FOUR YEARS AGO, Sony Classical released all of Leonard Bernstein’s symphony recordings (with the New York Philharmonic) in one 60-CD box set that quickly sold out its initial pressing. Bernstein’s conducting is always reliable, often surprising, and if the symphonies set filled a gap in your collection, here’s the sequel: Leonard Bernstein Edition: Concertos & Orchestral Works (Sony Classical) puts into one 80-disc set all of the works he recorded that didn’t have the word “symphony” in the title, but excluding operas and other vocal works. Thus there are 28 CDs of concertos, with too much Isaac Stern for my taste–but there’s plenty with Francescatti to make up for it and such pianists as Rudolf Serkin, Glenn Gould (the notorious Brahms No. 1 is here) and Bernstein himself. Leaving 52 discs of basic-rep orchestral works, ranging from the ponderous profundity of Strauss (R.) and Wagner to the lighthearted capering of Strauss (J.) and Rossini. Some pieces you get more than once, some come with and without narration, but all of it is a bargain-priced bounty.

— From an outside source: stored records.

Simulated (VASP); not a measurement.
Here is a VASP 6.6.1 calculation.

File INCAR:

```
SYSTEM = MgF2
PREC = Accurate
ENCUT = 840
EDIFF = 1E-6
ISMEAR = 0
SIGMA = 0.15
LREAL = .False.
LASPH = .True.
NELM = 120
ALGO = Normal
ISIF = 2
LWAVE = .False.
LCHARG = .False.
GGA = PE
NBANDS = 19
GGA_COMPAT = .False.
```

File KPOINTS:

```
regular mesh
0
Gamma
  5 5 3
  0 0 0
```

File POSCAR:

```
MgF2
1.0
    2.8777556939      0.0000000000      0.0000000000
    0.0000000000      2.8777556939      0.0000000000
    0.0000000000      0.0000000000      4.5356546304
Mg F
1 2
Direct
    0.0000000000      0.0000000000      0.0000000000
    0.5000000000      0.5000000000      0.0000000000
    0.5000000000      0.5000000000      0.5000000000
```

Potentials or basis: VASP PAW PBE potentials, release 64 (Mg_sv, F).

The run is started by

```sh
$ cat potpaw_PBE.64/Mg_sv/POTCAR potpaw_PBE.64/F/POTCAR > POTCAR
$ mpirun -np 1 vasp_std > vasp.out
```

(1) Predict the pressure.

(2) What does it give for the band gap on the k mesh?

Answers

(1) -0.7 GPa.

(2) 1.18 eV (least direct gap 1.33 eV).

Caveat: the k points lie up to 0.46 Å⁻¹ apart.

The late Claudio Abbado bounced from label to label during his long career, eventually more or less settling with DG, but Sony has issued a 39-CD set of his Complete RCA and Sony Recordings, most of which were made during eight of his years at the Berlin Philharmonic. It’s a bit of a hodgepodge, although he recorded CDs capturing the varied programming of his Prometheus- and Hölderlin-themed seasons there. There’s a nice chunk of Mozart, a Beethoven’s Ninth with Jane Eaglen and Bryn Terfel, Mussorgsky’s “Boris Goudonov,” and a bubbly New Year’s Eve all-Richard Strauss program. Abbado’s recordings of all six Tchaikovsky symphonies with the Chicago Symphony are here, Rossini and Verdi overtures with the London Symphony and, earliest of them all, a delightful set of Bach’s Brandenburg Concertos recorded with a handful of members of La Scala orchestra in 1976.
The indefatigable Jordi Savall put together a lavish book (with three CDs) titled Bal-Kan (Alia Vox), a musical attempt to spread peace in the Balkans. What politics rends asunder, Savall labors to unite, bringing together musicians from this variety of regions to demonstrate their sounds and styles and combine them with others–as people are naturally inclined to do when not blinded by phony patriotism. Savall’s protean ensemble, Hespèrion XXI, is joined by instrumentalists and singers from Bulgaria and Macedonia, Hungary, Serbia and Romania, Greece, Bosnia and Turkey, and Armenia, among other regions, and the progression of tracks on each of the lively discs plays no favorites.
Our own country was fractured 150 years ago by a war that also shaped our musical heritage. Anonymous 4 collected 18 of these songs for their latest CD, 1865 (Harmonia Mundi), and if there is any complaint to be made, it’s that they sound too good. I’m used to these as ragged-edged campfire-type songs, but Stephen Foster’s “Hard Times Come Again No More” benefits greatly from the beauty and precision of the four voices. Fiddler and banjoist Bruce Molsky lends instruments and voice, only ramping up the poignancy of Henry Clay Work’s “The Picture on the Wall.” And what a shock to hear “Listen to the Mocking Bird” in its original form!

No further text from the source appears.